I’m always one for honesty, but when you’re doing your paperwork for an initial public offering, I don’t think that’s the best time to admit you are never going to be profitable. That’s exactly what social media behemoth Snapchat did yesterday. After reporting a $514 million net loss in 2016, Snapchat executives admit that they “may never achieve or maintain profitability.”

That’s not exactly what potential investors want to hear.

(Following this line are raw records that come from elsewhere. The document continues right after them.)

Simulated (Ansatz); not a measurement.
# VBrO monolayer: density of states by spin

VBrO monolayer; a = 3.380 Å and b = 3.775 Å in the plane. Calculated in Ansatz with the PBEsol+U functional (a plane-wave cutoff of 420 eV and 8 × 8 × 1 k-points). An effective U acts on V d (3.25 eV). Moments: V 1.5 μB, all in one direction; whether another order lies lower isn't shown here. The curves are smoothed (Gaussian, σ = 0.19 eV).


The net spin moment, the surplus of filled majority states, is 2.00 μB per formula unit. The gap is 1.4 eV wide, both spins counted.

Snap filed with an initial size of $3 billion, a placeholder amount used to calculate fees that may change. It will seek to raise as much as $4 billion in the IPO, people familiar with the matter have said, for a market value of as much as $25 billion. The company plans to use proceeds from the offering for general corporate purposes, which may include acquisitions, the filing shows. –Bloomberg

Twitter, which went public in 2013, will be one of the primary comparisons to how Snapchat’s value will be judged, and it’s not a great story. Though Twitter remains one of the most popular social networks, their growth has stagnated over the last few years and they have never shown a profit.

And that has, in turn, slowed the growth of their stock.

If Twitter has not been able to grow as a business and entice investors, how can Snapchat, who has already admitted that being profitable isn’t likely, nor should it be the focus. It’s something a startup can say and get away with, but not something you can say as a publicly-traded company whose value is actually calculated by its… value.